Notwithstanding Monday’s big stock market drop, the outlook for investors is getting cloudier. While President Trump and the Republicans have made many promises that appeal to investors such as corporate tax reform, and easier access to natural resources for E&P firms, the actions that have been prioritized so far, have little relation to business.

The risk for investors is that the new administration may become so bogged down in non-business issues that they are unable to effectively implement their pro-business plan. Yet investors have been largely sanguine nonetheless. A new survey of investor’s sentiment shows investors are largely unconcerned about these political risks.

The survey was put out in late January by Etrade Financial and found particular optimism among energy investors.

Specifically, the survey found:

• Bullish sentiment was at 65 percent, the highest level measured by the survey since Q1’15, and up 20 percentage points from Q1’16.

• Three out of five investors believe the market will rise this quarter, up 26 percentage points from Q1’16.

• More than three out of five investors also believe the U.S. economy is healthy enough for additional rate hikes this quarter, up 16 percentage points from Q1’16.

More importantly for investors, three sectors dominated investors lists as attractive investment areas. In order of greatest investor interest, these sectors were Energy, Financials, and Healthcare.

• Energy. More than half of all investors believe the energy sector offers potential in Q1, up seven percentage points from the previous quarter. Interest in the energy sector is at its highest point in more than a year, perhaps in response to President Trump’s calls to implement pro-energy measures.

• Financials. Investor interest in financials surged 14 percentage points from the previous quarter, rising to 46 percent in Q1. With additional Fed rate hikes expected in 2017, investors may view financials as a sector that could potentially benefit. Additionally, many investors may view the sector favorably due to potential industry-wide deregulation proposed by President Trump.

• Health care. Interest in health care remains high with 42 percent of those surveyed interested in the sector for Q1, perhaps due to the President’s stated determination to repeal Obamacare and push for industry deregulation. Related: Is Deepwater Drilling About To Make A Comeback?
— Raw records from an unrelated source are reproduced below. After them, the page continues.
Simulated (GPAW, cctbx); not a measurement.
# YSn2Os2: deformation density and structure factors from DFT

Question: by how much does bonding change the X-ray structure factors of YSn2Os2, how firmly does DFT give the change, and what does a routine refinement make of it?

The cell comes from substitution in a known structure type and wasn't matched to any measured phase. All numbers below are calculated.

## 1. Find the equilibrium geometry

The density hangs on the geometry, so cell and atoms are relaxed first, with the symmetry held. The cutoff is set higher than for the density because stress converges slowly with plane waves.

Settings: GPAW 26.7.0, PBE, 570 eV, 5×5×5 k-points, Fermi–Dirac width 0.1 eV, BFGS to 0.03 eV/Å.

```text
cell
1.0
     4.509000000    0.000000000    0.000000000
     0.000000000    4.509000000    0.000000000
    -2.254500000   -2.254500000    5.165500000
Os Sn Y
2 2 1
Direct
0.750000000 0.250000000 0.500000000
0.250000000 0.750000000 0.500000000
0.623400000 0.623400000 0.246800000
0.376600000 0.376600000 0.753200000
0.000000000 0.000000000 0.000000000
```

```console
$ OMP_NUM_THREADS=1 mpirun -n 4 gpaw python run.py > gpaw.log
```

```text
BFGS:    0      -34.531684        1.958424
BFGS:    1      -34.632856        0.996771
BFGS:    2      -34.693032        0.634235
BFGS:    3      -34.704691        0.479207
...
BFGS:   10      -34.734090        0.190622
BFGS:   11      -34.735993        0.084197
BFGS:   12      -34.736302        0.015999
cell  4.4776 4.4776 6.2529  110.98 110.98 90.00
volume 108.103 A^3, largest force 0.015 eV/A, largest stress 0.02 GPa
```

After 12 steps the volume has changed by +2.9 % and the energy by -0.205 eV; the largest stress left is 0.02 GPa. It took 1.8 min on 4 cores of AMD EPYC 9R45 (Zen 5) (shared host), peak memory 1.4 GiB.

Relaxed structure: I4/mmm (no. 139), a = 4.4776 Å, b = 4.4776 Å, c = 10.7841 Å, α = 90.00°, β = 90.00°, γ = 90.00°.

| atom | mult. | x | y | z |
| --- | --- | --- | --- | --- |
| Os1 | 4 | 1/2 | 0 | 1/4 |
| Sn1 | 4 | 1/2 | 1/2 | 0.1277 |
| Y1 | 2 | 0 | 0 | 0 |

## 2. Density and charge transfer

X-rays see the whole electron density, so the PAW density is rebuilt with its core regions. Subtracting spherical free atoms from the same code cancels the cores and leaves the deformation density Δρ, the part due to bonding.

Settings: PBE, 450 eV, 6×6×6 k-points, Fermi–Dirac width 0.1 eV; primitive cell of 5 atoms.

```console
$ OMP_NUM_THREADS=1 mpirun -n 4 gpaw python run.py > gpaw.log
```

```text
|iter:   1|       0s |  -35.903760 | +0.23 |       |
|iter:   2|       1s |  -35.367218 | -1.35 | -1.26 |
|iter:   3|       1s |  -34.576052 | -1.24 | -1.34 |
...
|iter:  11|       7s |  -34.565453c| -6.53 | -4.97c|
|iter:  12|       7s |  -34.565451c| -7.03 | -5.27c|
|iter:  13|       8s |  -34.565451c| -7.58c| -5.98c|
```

If sentiment is any indication then, the energy sector may have more good days ahead. At the same time, investors need to be wary of taking investment action based solely on investor sentiment. While sentiment may be a bullish indicator in the very short run, it is often associated with longer term declines.

The reality is that the average individual investor earns a return of roughly 4% in their portfolio over time according to the best studies on the topic. That abysmal return is despite a market that has an average return of 10.8% since 1949. The reason individual investors do so badly is that they get emotional and trade too often buying into the market when it is highest, and selling when it is lowest. Thus buying into a stock simply because other individual investors are doing so, is often a bad decision.

None of this is to say that the energy sector does not have a bright outlook ahead of it, or that investors cannot profit from investing in the space – it does and they probably can. However, investors need to be cautious, look at the economics behind the industry, and then make investing decisions accordingly. If the bulk of individual investors are doing that, then the sentiment numbers are positive for the right reason. If investors are just chasing the herd though, they may find themselves part of a pack of lemmings headed over a cliff.